Most experts agree that generative AI has huge potential when it comes to creating a win-win for both law firms' bottom lines and their clients in efficiency and cost savings. However, the question of how to make that work is not fully defined, according to several technology consultants to law firms.
"There is a general concern among law firm management around this topic, but ultimately what it means for law firms' business models still feels like a pretty open question," said Sean Monahan, senior director in the strategy and transformation practice at consulting firm Harbor Global.
There is a tension between corporate clients' expectations of some level of cost savings as their outside counsel invest in AI, and the reality that for many law firms AI has been a massive cost when it comes to buying the technology, training staff and implementing its use, Monahan said.

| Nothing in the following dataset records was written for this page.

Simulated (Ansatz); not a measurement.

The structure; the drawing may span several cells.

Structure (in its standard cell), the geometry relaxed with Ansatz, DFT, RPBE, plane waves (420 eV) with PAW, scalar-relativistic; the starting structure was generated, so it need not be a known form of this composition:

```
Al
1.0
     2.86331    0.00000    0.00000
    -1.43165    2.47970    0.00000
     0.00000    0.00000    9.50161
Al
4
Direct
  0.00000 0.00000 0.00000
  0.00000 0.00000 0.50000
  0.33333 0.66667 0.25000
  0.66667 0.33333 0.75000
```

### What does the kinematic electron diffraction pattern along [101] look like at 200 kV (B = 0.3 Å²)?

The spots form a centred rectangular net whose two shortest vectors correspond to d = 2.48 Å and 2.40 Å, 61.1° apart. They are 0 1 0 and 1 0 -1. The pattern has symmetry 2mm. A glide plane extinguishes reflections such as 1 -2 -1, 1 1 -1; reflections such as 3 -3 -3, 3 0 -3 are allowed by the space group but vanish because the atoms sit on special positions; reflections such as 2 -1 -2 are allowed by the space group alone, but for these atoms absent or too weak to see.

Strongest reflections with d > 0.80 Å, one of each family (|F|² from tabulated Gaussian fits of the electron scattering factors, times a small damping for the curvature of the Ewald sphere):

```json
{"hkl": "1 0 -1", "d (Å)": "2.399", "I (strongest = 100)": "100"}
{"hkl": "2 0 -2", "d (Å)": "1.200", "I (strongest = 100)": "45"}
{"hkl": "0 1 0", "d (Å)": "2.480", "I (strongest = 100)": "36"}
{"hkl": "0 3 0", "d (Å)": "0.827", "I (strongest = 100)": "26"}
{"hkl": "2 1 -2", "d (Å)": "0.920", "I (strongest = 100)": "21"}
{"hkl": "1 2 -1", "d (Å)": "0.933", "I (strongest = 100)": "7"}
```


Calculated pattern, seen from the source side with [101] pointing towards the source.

"They are hearing from clients, 'If you can do this faster, this should be reflected in our bills.' But firms are saying, 'We are putting a huge amount of time and money and energy into this, but we're barely able to pass along savings because of the huge up-front investment,'" he said.
In fact, rather than passing along savings, many law firms are instead passing along the cost of the investment to their clients through line item fees for AI or research and development fees, the consultants said.
The potential to truly create a win-win for both clients and outside counsel with AI largely rests on the implementation of alternative fee arrangements, or value-based billing, a concept that has been slow to catch on among many corporate law firms, according to Lourdes Fuentes, founder and CEO of Karta Legal, a legal operations and law firm management consulting firm.
Because many large law firms bill their services by the hour, an uptick in efficiency could mean fewer hours billed on a given matter and less revenue generated for the law firm.
For firms with high-volume practices like immigration, trusts and estates, personal injury and family law, the answer is relatively simple: They can do more work faster and bill with a flat fee based on the matter rather than the hour.
But for large law firms and sophisticated boutiques, the answer may be to use AI to become more efficient on lower level tasks in order to free up lawyers to dedicate their time to high level, "intellectual," high cost tasks that are still billed by the hour, Fuentes said.
"You have seen how rate increases are happening in most of BigLaw. I think part of what's guiding that is the expectation that their lawyers are doing more high value work," she said.
The rate increases "could be a strategic move to hedge against the anticipated reduction in billable hours driven by AI advancements — a shift that appears increasingly inevitable in the near future," Fuentes said
Rather than approaching the implementation of AI as an opportunity to strategically enhance their bottom lines, many firms are doing it as more of a box-checking exercise because clients are asking them what they're doing in this area, according to Andy Morris, a senior adviser at Unbiased Consulting. Morris previously held technology leadership roles at WilmerHale, Hogan Lovells and Thompson Hine, as well as professional services giant Accenture.
The same thing happened around other technological innovations in the past, he said.
"The clients will see something emerging, a technology or something that's supposed to make things better, faster or cheaper, and they'll throw it in their RFPs. So then the firms that work for them get reactionary and say, 'We need to say we're doing something,' without a thought as to how it could drive a benefit to the firm," Morris said.
Morris said he wishes he could wave a magic wand and help firms approach the implementation of new products or processes like AI by first defining the value of those services both internally and to clients.
He said law firms need to start thinking about AI by deciding what area of their business makes the most sense to target — maybe that's a single practice group or a certain type of work — "then envision what efficiency would look like, then decide how to monetize that."
Monetization may mean charging for matters on a flat fee basis, or the technology could add value that allows the firm to charge more for its services, or it could mean becoming more efficient to allow the firm to capture more business from existing and prospective clients.
The last step would be to implement the technology, Morris said.
"If you start by delivering things for the client, you're putting the cart before the horse, in my opinion," he said.